Kleist was aware that possession of north Uelzen would decide the battle. He ordered his last brigade to march behind the town and take it. Unfortunately the only available brigade was 8 Landwehr.
Because of the large gap between his cavalry and artillery, and the infantry, Reynier was unable to exercise command of both. He left the former and rode back to the infantry to take command of 13 infantry brigade, the only full strength one. He force marched them towards north Uelzen, and they reached it just as 8 Landwehr entered from the north.

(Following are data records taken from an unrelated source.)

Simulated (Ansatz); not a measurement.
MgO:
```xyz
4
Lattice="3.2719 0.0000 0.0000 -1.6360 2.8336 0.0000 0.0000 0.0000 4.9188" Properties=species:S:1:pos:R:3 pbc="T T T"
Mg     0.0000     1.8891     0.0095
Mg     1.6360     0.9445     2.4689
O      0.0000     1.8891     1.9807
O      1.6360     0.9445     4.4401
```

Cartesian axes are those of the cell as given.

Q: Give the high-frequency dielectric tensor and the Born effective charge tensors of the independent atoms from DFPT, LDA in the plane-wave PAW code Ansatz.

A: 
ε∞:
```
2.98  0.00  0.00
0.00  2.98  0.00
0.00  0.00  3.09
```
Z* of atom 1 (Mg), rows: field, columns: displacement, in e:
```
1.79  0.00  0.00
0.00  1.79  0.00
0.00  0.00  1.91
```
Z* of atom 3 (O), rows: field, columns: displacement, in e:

South Uelzen was occupied by the Prussians, but they could not advance due to enemy artillery, Kleist ordered his guns to limber so that he could reposition them within range of the enemy cavalry. As soon as he did so the French cuirassiers charged them, and the gunners had to seek safety in the nearby infantry square. The Prussians were now without artillery or effective cavalry.
Although the French cavalry prevented the enemy gunners from manning their guns, they could not prevent the infantry square from pushing them away from the abandoned guns, and towards their own artillery. To avoid masking their own guns they eventually had to withdraw away from the square. This allowed the Prussian gunners to limber their guns and withdraw them.
The battle concentrated on north Uelzen. The elite French infantry pushed the landwehr out of the town, but Kleist has a second brigade ready to continue the skirmish. As night approached they were also evicted from the town.
The French held north Uelzen, the Prussians south Uelzen. With only one infantry brigade Reynier could not attempt to take the other half of the town. With two infantry brigades in rout Kleist could not continue the battle for north Uelzen.1600 27 July 1813
The Prussians had started the battle with light casualties spread through their infantry brigades. Although they outnumbered the French infantry, they were at a great disadvantage in a one to one skirmish fight. The French cavalry and artillery prevented Kleist bringing his greater number of infantry against north Uelzen.
So one by one the Prussian infantry were defeated, and routed. 13 French brigade only suffered light casualties, and were capable of holding the north Uelzen as night fell.
Despite their lack of effective cavalry, the Prussians were able to retire during the night behind a strong infantry rear guard. They had suffered heavy infantry casualties, to add to those obtained in the earlier battle. The French had only suffered light casualties to 13 infantry brigade.
This was a decisive French victory. 2nd Prussian corps would take a long time to recover from their casualties and the Prussian north flank was now open. IV French corps also had considerable casualties, but they would recover sufficiently during the night to be capable of limited operations the following day.